Written by Dan Heymann
(Copyright to Heymann/Cohen/Cohen/Fox)

I knew a man who lived in fear
It was huge, it was angry, it was drawing near
Behind his house, a secret place
Was the shadow of the demon he could never face
He built a wall of steel and flame
And men with guns, to keep it tame
Then standing back, he made it plain
That the nightmare would never ever rise again
But the fear and the fire and the guns remain

It doesn’t matter now
It’s over anyhow
He tells the world that it’s sleeping
But as the night came round
I heard its lonely sound
It wasn’t roaring, it was weeping

And then one day the neighbors came
They were curious to know about the smoke and flame
They stood around outside the wall
But of course there was nothing to be heard at all
“My friends,” he said, “We’ve reached our goal
The threat is under firm control
As long as peace and order reign
I’ll be damned if I can see a reason to explain
Why the fear and the fire and the guns remain”

By this time maybe you’re still puzzled on what those lines really mean.

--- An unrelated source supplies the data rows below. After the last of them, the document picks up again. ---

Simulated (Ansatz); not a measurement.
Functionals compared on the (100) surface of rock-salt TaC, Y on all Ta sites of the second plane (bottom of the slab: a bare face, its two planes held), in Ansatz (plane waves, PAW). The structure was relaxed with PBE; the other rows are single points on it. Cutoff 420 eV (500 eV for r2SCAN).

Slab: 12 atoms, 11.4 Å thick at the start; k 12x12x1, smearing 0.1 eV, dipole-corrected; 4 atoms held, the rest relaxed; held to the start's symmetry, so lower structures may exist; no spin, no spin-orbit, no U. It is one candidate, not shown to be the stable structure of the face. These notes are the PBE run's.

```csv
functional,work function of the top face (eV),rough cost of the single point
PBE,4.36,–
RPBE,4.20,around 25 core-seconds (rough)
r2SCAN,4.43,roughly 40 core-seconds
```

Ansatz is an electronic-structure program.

The man” referred to in the Weeping lyrics is the late P. W. Botha, one of the last white leaders of South Africa before the end of the Apartheid regime; the “demon he could never face” in the Weeping lyrics refers to the aspirations of the oppressed majority, while the Weeping lyrics also refer to the “neighbors“,  literally the journalists from other countries who were monitoring the situation in South Africa.

I guess, that is enough for you to fully understand the real meaning of the song. there’s no other complications really, aside from the metaphorical issues stated above.

Now re-read the lyrics and discover how beautiful it is, and fully understand why this song made me cry.

What touched me most is the chorus. wahuhu. what a good irony to call the aspirations of the oppressed majority a “monster” — a monster that the man tamed with guns and chaos, a monster that was caged in oblivion, a monster that were never heard roaring but weeping. These lines made me feel.. how should i say it.. touched me deeply. the first time i listened to this song, it reminded me of those who have been forced to the darkness of oppression, and forced to feel the pain of discrimination. and this sad truth is the reality they [even we] can’t escape.